WASHINGTON — FBI director nominee Kash Patel told lawmakers during his Thursday confirmation hearing that the number of US drug deaths, homicides and rapes should be halved — while brushing off Democratic critics by saying that “ticking off some people” was evidence of a job well done.

The Long Island native pledged to “make sure we don’t have 100,000 rapes in this country next year, make sure we don’t have 100,000 drug overdoses from Chinese fentanyl and Mexican heroin, and make sure we don’t have 17,000 homicides.”

Patel, 44, said “those numbers need to be cut in half immediately, and the public will regain trust in the FBI and law enforcement.”

The nominee largely avoided taking the bait of political opponents on the Senate Judiciary Committee, while making a candid assessment of his foes to Sen. John Kennedy (R-La.)

“You’ve made a lot of people mad, haven’t you?” Kennedy asked Patel, a former congressional, defense and intelligence official known for propagating the theory of “deep state” bias against President Trump during his first term.

“It seems so, senator,” Patel concurred.

“You think maybe you made the right people mad?” Kennedy followed up, to chuckles in the audience.

“As my FBI agents, the brick agents told me, when I was running cases with them across this country and around the world, if you’re not ticking off some people, you’re not doing your job right,” Patel said.

Kennedy then pushed back on Democrats who had branded Patel a “conspiracy theorist.”

“Sounds to me like we need to get some new conspiracy theories because all the old ones turned out to be true” the senator said. “Conspiracy theorists are up something like 37-0.”

Patel pledged to Kennedy that he would not use the FBI to go after Democrats — after Trump’s Mar-a-Lago residence was raided in 2022 to recover national security documents and after since-departed bureau leaders were caught swapping anti-Trump messages during a leaky probe of whether the Republican illegally colluded with Russia to win the 2016 election.

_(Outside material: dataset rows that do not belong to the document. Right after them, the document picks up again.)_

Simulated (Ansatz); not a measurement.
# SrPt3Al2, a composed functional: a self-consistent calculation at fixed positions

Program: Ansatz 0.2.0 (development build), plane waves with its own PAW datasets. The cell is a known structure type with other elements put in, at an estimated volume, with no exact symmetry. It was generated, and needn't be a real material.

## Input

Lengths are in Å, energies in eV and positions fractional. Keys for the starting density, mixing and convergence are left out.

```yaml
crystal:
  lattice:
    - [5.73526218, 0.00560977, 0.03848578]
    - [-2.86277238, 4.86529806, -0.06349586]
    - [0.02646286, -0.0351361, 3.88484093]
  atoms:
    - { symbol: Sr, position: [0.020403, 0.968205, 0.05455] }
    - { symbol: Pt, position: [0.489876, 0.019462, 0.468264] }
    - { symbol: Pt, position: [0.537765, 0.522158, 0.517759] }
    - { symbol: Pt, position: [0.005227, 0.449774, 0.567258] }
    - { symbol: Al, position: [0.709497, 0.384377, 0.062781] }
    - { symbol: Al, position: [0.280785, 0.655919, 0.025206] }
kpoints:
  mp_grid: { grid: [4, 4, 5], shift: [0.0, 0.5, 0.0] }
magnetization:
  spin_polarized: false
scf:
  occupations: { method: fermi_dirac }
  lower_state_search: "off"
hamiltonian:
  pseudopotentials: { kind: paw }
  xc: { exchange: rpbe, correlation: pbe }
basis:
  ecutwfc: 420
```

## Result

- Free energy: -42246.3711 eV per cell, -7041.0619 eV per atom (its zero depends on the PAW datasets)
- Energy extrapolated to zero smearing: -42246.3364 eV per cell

“When reforming the FBI and Justice Department, ‘two wrongs don’t make a right, but they do make it even’ is the wrong approach, isn’t it?” Kennedy asked.

“That’s correct,” Patel replied.

Some of Trump’s supporters, including White House budget director nominee Russ Vought, have advocated for the FBI to be “abolished,” but Patel insisted “98% of the FBI is courageous, apolitical warriors of justice.

“They just need better leadership,” he added.

Patel fended off Democratic attacks largely without fireworks — distancing himself from his connection to circulating a recording of jailed Capitol riot participants singing together and referring senators to his financial disclosures without delving into them.

Patel, who worked 12 years as a public defender in Florida before serving in the Justice Department as a trial attorney from 2014 to 2017, received praise from Sen. Mike Lee (R-Utah) for his views on Fourth Amendment protections for American records.

He slammed congressional Democrats for unleashing a barrage of abuse against him, including a message that called him “a detestable sand n—– who had no right being in this country.”

Sen. Amy Klobuchar (D-Minn.) attempted to lean into Patel for at one point saying that the FBI headquarters “should be shut down and reopened as a Museum of the Deep State.”

“If the best attacks on me are going to be false accusations and grotesque mischaracterizations, the only thing this body is doing is defeating the credibility of the men and women at the FBI,” he fired back.

“I stood with them, here in this country, in every theater of war we have, I was on the ground in service to this nation. And any accusations leveled against me that I would somehow put political bias before the Constitution are grotesquely unfair.”